The Internet is a valuable tool for learning and research. However, its primary use amongst teens is social media.

While there’s nothing wrong with staying up to date on the lives of friends and local events, more often than not, social media can be a harmful and destructive force in a young person’s life. Since it is not safe to assume that teenagers are consistently using social media appropriately, one way to protect your child from damaging their future, engaging with predators or simply posting something they will regret is by using the privacy settings.

Many apps and social media platforms have privacy settings, yet this tool goes unnoticed. These settings are put in place to control who is able to view your profiles, posts and other information that may have been included in registering to use Instagram and/or Facebook.

Since privacy settings are often an afterthought, many are either unaware of their existence or choose to forego putting these digital boundaries in place. However, taking a few moments to do so could greatly increase your child’s safety.
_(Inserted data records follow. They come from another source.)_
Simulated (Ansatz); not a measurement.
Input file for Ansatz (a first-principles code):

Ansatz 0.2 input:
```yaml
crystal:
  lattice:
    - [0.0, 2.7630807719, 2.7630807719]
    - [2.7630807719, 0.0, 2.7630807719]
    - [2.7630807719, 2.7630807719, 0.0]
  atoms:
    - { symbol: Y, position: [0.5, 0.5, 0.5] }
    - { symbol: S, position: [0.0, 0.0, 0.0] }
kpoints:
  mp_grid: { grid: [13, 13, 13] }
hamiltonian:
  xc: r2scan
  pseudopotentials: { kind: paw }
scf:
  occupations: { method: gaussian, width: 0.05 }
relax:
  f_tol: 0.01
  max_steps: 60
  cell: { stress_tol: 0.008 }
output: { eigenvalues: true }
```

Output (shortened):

    • To effectively manage your privacy settings, be sure to set them up right after you create a new account.
    • While it may seem obvious to never share your home address or cell phone number, often times this information is required to set up social media accounts. Something as simple as a zip code can reveal enough about your location to put you at risk of identity theft or burglary.
    • Keep any financial information, passwords, addresses and phone numbers off limits from public screens; and check your privacy settings regularly to ensure they are still protecting your information as efficiently as possible.
    • Another mistake is posting your social calendar or vacation plans, which many teens are notorious for doing. This lets predators and criminals know when you will and won’t be home, and where to find you in the meantime. Keeping your exact travel plans off of social media and your photos private can protect you from potential security risks.
    • Posts and private conversations can also be protected with privacy settings, and it’s a good thing, too. Posting something personal you may regret later, or something that may contain too much sensitive information can at least be hidden from the eyes of strangers until it is removed.
    • In deciding what you should apply privacy settings to, simply think about whether it is information you would be comfortable with a complete stranger having access to.
    • With new updates and additions to apps and websites, there may be new settings to put into effect.
    • Delete any apps you don’t use. They may be gathering data and information while you’re not using them, and your safest bet is to get rid of them entirely.

Children and teenagers do not always immediately understand the repercussions of sharing or posting personal information online. Having a discussion with your teenager as early as possible about how to use privacy settings, and what not to put on the Internet, could save them from not getting into the college of their choice, having their credit ruined or even being targeted by predators.

The earlier you have these conversations, and the more privacy settings you put in place, the safer the Internet could be for your child.